Third-quarter fundraising numbers are out, and they show a notable shift toward Vermont Senator Bernie Sanders in the Democratic money primary.

The top two Democratic contenders are also beating the Republican field handily in direct campaign donations. But Republicans are cleaning the Democrats’ clocks when it comes to Super PAC funding. Tens of millions of dollars from a relatively small number of very big donors appear to be serving as a firewall of sorts as the Republican Party struggles against demographic changes that tend to favor their Democratic rivals.

On the Democratic side, there’s been a significant shift in momentum. In the previous quarter, which ended in June, the Clinton campaign took in more than three times as much as Sanders’s insurgent campaign. But the data released this week, which tracked donations through the end of September, showed Sanders raising $26.2 million to Clinton’s $29.9 million.

For the cycle, Clinton’s raised $3.7 million more than the populist from Vermont, but her campaign has also blown through more cash than any other candidate—overall, she’s spent more than Sanders has raised during this cycle—and she ended the quarter with $33 million, just $6 million more than her closest challenger.

Sanders is dominating all other candidates among small donors, which could give him a marked advantage as the primary continues. Almost three-quarters of his haul this quarter came from donors giving $200 or less, and the campaign told the Huffington Post that only 270 of his nearly 700,000 donors—less than half of 1 percent—have given the maximum individual contribution of $2,700 for the primary. That means that Sanders can go back to his donor base repeatedly as the race progresses.

Only 17 percent of Clinton’s contributions were from small donors. According to Politico, more than half of her take last quarter was from donors who are now maxed out and can’t give again until the general election gets underway.
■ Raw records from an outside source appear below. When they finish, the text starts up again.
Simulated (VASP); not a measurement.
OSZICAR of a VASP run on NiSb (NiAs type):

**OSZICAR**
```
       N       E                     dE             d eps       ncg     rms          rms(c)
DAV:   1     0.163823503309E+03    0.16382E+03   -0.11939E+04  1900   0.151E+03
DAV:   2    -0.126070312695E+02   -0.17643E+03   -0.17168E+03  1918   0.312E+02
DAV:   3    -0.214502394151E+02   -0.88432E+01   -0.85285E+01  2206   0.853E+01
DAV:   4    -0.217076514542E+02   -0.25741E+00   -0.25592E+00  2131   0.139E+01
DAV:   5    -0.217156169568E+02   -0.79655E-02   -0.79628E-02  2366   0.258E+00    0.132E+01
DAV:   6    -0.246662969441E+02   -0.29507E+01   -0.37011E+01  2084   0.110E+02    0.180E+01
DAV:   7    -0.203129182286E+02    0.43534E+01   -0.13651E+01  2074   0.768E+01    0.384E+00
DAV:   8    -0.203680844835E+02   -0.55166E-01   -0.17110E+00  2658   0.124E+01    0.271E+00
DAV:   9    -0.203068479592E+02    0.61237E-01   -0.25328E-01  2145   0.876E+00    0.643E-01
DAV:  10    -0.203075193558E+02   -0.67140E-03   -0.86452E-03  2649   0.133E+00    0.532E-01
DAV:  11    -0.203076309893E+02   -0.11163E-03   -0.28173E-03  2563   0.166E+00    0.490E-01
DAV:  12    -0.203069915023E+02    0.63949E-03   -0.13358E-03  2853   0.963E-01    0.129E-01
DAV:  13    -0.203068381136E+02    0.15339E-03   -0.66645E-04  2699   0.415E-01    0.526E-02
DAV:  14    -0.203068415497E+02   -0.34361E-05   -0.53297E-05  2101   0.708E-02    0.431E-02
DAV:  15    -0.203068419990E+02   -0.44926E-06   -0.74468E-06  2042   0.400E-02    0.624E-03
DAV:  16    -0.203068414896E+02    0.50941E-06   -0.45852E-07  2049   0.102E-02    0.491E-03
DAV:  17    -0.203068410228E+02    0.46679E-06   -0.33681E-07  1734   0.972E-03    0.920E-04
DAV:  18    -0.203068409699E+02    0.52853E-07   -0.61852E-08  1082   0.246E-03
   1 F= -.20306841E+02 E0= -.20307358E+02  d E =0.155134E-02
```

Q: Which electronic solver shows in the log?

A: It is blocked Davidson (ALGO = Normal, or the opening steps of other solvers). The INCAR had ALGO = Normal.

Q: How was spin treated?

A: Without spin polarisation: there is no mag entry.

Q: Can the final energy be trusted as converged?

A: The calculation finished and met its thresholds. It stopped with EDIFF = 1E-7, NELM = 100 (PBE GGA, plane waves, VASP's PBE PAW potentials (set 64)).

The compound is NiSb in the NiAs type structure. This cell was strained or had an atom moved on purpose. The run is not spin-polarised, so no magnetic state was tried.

On the other side of the aisle, Ben Carson’s ideology couldn’t be more different from Sanders’s, but his fundraising profile was similar. His campaign raised almost $21 million dollars last quarter—top among Republicans—and 60 percent of that money came from small donors. (A larger share of Donald Trump’s take, 71 percent, was from people giving $200 or less, but apparently there aren’t that many folks lining up to give a billionaire their hard-earned dollars, and his overall totals were less than those of Ohio Governor John Kasich and New Jersey Governor Chris Christie.)

Overall, direct donations to the top two Democratic candidates easily outpaced the totals of their top-tier rivals on the Republican side. At the end of the quarter, Clinton and Sanders alone had just $1 million less in the bank than all 15 GOP candidates combined, according to The Washington Post.

The picture looks very different when it comes to Super PAC dollars. Sanders has no significant Super PAC behind him. According to OpenSecrets, the group backing Clinton, Priorities USA, has raised $15.6 million for the cycle. Meanwhile, Jeb Bush’s top outside group, Right to Rise USA, has hauled in $103 million, more than four times what his campaign’s raised in direct donations. And while Texas Senator Ted Cruz’s campaign has hauled in $26.6 million overall, his many Super PACS—the guy has seven that have raised at least a quarter mil—have taken in a combined total of $38.7 million. Florida Senator Marco Rubio’s top Super PAC has also raised more money than his campaign.

In a remarkable piece of reporting for The New York Times last week, Nicholas Confessore, Sarah Cohen and Karen Yourish shed some light on the fattest of fat-cat donors through the first two quarters of this year. Their analysis found that just 358 families, and the corporations they controlled, donated well over half of the money in this election cycle, mostly through Super PACs, and “the vast majority” of that cash went to Republicans.

The reporters focused in on the top 158 families, who donated a whopping $176 million through June. These mega-donors, according to The Times, are “overwhelmingly white, rich, older and male,” and 138 of them are conservative, “contributing tens of millions of dollars to support Republican candidates who have pledged to pare regulations; cut taxes on income, capital gains and inheritances; and shrink entitlement programs.”

If this trend continues through the 2016 cycle—with Democrats leading the GOP in direct campaign contributions while a relatively small number of large donors fund Republican Super PACs—it will set up an interesting dynamic. Super PACs can raise vast sums of money without disclosing their donors, but they also come with certain disadvantages for a campaign. While the rules against campaigns coordinating with their outside groups are hardly being enforced, the PACs can’t pay for campaign infrastructure—things like staff, offices, or a candidate’s travel. Wisconsin Governor Scott Walker learned this lesson the hard way, dropping out of the race with little money in his campaign coffers, although his goofily named Unintimidated PAC had raised $20 million, second only to Jeb Bush’s.

And while they can blanket the airwaves with ads, broadcast media also charge Super PACs a premium for advertising time, sometimes getting up to four times as much as they did from campaigns directly during the 2012 cycle, according to Bloomberg Business.

It will be interesting to see whether these trends persist as we get closer to actual votes’ being cast. Did Hillary Clinton’s strong performance in last week’s debate soothe jittery donors enough to for her to regain the fundraising lead she enjoyed in the second quarter, or will her maxed-out donors prove to be a drag on her numbers? Will the GOP field shrink, and the remaining candidates get a boost in direct fundraising, or will they continue to be kept afloat with a boatload of Super PAC money? We’ll know the answers in February.